Fifteen Ways of Looking at the Media Blackout of Richard Engel's Abduction, Vol. II: Against
The overwhelming majority of messages I got in response to Peter Bouckaert's call for an email campaign were critical of Gawker's decision not to honor the Richard Engel media blackout. But not all of them. Somalia Report publisher Robert Young Pelton, a longtime freelance reporter, wrote me to alert me to Bouckaert's campaign and to tell me that "having been kidnapped and involved in dozens of corporate bungled kidnaps, I can say there is no evidence that keeping things quiet does anything than protect the corporate image and pocketbook." Pelton is has reported from Iraq, Afghanistan, Colombia, Somalia, Chechnya, and elsewhere. He was the first American to discover an injured John Walker Lindh and interview him near Mazār-e Sharīf. Pelton was kidnapped and held for ten days in 2003 by a right-wing Colombian paramilitary group. I asked him to put his thoughts into a longer email.
As publisher of Somalia Report, I tracked over 300 kidnap cases every week. As an author with two decades years of experience with groups that kidnap—and as a former hostage held by death squads in Colombia—I don't like the idea of media self-censorship. Typically large organizations will attempt to strong-arm media outlets using the "for their security" line when an employee is kidnapped. There exists no proof that censorship helps expedite a safe release, and there is no proof that accurate information about a victim harms him. Inaccurate reporting about wealth, religion, political views and affiliations could influence a kidnap victim's status, because they could be perceived as lying to their captors. But censorship historically has only covered up a host of corporate incompetence and handwringing.

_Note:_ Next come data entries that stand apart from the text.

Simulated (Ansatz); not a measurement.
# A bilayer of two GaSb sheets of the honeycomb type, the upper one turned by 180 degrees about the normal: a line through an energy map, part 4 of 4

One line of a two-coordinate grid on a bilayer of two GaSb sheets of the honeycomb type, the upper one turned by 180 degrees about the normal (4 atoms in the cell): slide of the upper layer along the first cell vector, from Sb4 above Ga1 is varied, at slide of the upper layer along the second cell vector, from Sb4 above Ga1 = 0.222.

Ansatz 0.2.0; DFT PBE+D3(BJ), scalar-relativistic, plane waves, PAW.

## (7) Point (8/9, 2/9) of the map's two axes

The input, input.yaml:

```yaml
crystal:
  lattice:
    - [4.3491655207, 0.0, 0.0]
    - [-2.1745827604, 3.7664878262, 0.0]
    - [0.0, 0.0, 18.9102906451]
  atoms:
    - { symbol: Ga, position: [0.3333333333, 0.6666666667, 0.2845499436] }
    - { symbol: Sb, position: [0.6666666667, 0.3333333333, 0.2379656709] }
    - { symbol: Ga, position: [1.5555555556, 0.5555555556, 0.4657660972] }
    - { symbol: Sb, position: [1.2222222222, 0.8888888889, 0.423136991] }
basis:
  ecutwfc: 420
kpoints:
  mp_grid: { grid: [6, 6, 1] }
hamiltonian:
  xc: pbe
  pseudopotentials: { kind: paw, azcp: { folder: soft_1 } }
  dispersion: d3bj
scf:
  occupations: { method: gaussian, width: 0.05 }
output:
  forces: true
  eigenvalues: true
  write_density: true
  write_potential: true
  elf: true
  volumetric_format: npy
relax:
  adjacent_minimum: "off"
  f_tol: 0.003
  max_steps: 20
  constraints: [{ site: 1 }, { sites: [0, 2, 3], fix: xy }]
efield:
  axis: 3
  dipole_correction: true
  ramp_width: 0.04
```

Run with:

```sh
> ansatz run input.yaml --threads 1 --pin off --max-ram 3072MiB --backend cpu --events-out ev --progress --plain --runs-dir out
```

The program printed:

When I was kidnapped in Colombia, I was working for National Geographic and Discovery TV. Both sent out press releases wondering what I was doing there, even though I had assignment letters and contracts with both. When I returned they sent a press person to exploit my successful release. Even though it had been accomplished by my friends and not by any effort on my employer's part.
Daniel Pearl, David Rohde, and Richard Engel are examples where their employers tried to keep the news of their kidnapping secret. In many cases, these blackouts are just a bald faced attempt to buy time mitigate bad publicity, reduce financial impact, and hide corporations' incompetence in their ability to get their employees back.
All the kidnappers have to do is use Google and Wikipedia...or ask the victim for information. In the case of Engel, modern social media is not restrained by formal demands for embargoes. The news was out.
As for the blackout protecting corporate interests, it may be telling that Daniel Pearl was murdered despite my attempts to introduce a fellow jihadi to negotiate being rebuffed. Rohde says he simply escaped, but the blackout helped suppress news that his firm had hired the controversial ex-CIA officer and Iran-Contra figure Dewey Clarridge to try to rescue him. And Engel's kidnap ended with an ambush from a local Islamic militia. There are horror stories from the wives and families of kidnap victims who are ignored, or when desperate for news of their loved ones are told that "it is being handled by professionals."
They rarely are.
The attempt to cover up kidnaps continue under this myth of security. Journalists like Michael Scott Moore languish in Somalia while his employer desperately tries to hide his kidnap. [Ed note: There doesn't seem to be an operating blackout on Moore's kidnapping.] NGO workers around the world are kidnapped while their employers try to hush it up.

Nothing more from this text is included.